Blood And Sand 1941 — directed by Reuben Mamoulian. Sports-drama. 125 minutes Color 1941.
★★★★★
The Story: The son of a renowned matador becomes a renowned matador, marries his childhood sweetheart, and throws it all away.
~

Blood And Sand, for its cinemaphotography, won Academy Awards for Ernest Palmer and Ray Rennahan. The film became famous for its beautiful appearance, so general curiosity arose as to how it was done. In a bonus, Richard Crudo, a president of the American Society of Cinemaphotographers teaches us how. Fascinating. Make sure you watch.

This famous film earns five stars because of the bonus accompanying it.

What I learned was how the cinemaphotographers ran the shooting and direction of such films and a lot of what we eventually see. I was ignorant of these matters. I had seen Blood And Sand when it came out in 1941 and years later, and again now, and still I did not notice, and I was not meant to.

I was not meant to notice the color scheme which confines itself to blue and yellow and red, and when the big arena in Mexico City was rented and filled with extras, and whenever these extras are seen in groups, still there are the grades of yellow in what they wear, the blues of suits and mantillas, the stab of red. Green lashes out to startle as does a pair of purple gloves on the female star’s hands. We are led to pay attention to the blue backgrounds of scenes, the yellow walls of others. The Production Designer and Cinemaphotographer put their heads together and created sets and backdrops for love scenes that do not disappoint, although the film as a whole may disappoint.

For it is less about blood and sand, than the lust and luxury they lead to. One would not go to this film for the perilous gore of bullfighting spectacle, as I did when I saw it for the second time in my 30s. But the film does not stint the sumptuousness which underlies and defines its narrative which is erotic.

At its center three of the great beauties of the screen move around one another, embrace, and enflame. These three are young. It is not hard to watch them. Everything in the film encourages us. Linda Darnell is eighteen when she plays the young wife. She is untouched, touching, and open. The ravishing Rita Hayworth is twenty-two. She plays sin with an open smile. Tyrone Power is twenty-six. No more sumptuous male beauty ever graced the screen.

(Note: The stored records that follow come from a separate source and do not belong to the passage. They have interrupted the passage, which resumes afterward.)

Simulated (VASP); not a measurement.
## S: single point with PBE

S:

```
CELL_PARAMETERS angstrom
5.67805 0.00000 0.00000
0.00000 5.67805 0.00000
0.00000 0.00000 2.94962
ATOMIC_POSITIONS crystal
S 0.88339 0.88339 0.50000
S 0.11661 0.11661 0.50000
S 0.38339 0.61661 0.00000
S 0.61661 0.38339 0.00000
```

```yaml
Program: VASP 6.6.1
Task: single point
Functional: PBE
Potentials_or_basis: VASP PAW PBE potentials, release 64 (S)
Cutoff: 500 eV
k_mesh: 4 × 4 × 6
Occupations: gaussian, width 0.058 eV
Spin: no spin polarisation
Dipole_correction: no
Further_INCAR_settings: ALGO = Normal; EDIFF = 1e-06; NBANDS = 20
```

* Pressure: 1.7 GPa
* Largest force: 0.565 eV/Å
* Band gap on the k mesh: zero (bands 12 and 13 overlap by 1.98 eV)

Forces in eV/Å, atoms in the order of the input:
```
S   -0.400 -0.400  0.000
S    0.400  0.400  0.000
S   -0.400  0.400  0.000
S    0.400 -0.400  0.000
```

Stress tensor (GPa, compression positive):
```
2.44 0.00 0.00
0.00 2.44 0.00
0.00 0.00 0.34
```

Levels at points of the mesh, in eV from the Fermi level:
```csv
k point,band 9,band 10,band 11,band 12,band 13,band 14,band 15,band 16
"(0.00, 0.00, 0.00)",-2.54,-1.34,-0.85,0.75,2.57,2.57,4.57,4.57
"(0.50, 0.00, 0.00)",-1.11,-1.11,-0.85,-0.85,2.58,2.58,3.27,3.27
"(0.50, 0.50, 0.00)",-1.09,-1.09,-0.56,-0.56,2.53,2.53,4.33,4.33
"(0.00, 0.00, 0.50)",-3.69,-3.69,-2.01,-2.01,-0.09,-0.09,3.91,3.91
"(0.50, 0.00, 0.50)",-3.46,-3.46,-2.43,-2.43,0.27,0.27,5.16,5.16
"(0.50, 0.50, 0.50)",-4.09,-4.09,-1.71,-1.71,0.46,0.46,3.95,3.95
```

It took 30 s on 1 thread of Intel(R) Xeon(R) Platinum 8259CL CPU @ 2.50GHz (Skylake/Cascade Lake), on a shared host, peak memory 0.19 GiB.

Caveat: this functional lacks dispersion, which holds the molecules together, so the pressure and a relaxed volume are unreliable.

For those were the days of matinée idols. Save perhaps for George Clooney and Robert Redford, we don’t have them anymore. But in the ‘30s we had Ronald Coleman, Erroll Flynn, Clark Gable, Cary Grant, Joel McCrea, Gary Cooper, Randolph Scott, John Payne, John Wayne, and Tyrone Power, men whose beauty permitted them everything. Even being miscast.

Is Tyrone Power miscast as a ragged, illiterate Spanish peon? You bet he is. Tyrone Power was a gent — but who cares? He had played Zorro and would do other Latin action heroes and be a big star South Of The Border. You buy Power in Blood And Sand simply because he’s there doing it. In those days Black Irish was as good as Hispanic.

If his acting here is inconsistent, so is the acting as a whole. The child actors are dreadful. Other actors, such as Laird Cregar, either digest the scenery whole or on their own manage to make dialogue which is poor sound real. This means that, although the story has carrying power, Mamoulian creates no sense of performance style, nor could he. This is not Garbo in his Queen Christina, but Fox in a limousine left behind under Valentino’s porte-cochere.

John Carradine, an actor of old-time vocal stage technique, gets by as he always does with direct subtextless presentation that one accepts because of silent respect for its outdated fashion. Who would so mean as to scold him? He is that rare thing, the completely unembarrassed actor.

Watch J. Carroll Naish pay attention as Power’s hairdresser. Watch the details. He is one of many characters who flare through and do good work: Lynn Bari as the termagant sister-in-law, George Reeves as one of Rita Hayworth’s discards, Russell Hicks as the grandee who houses her.

Anthony Quinn steals all his scenes starting with his first in which he blows tiny smoke rings as we accompany the now young men to their fates in the bull ring. You feel he knows he would be better than Power in the leading role, and he would be — but, so what, his envy feeds his role. And, boy, is he sexy. He can’t help it. At the end of their film lives, he and Rita Hayworth would act again in The Rover and as an old man his sexiness still vibrates. Quinn, like Warren Beatty, seems to have possessed sexual confidence from birth. He oozed it. His assurance gave him the ability to appear stupid, always an advantage for an actor, since stupidity does not mean want of cunning.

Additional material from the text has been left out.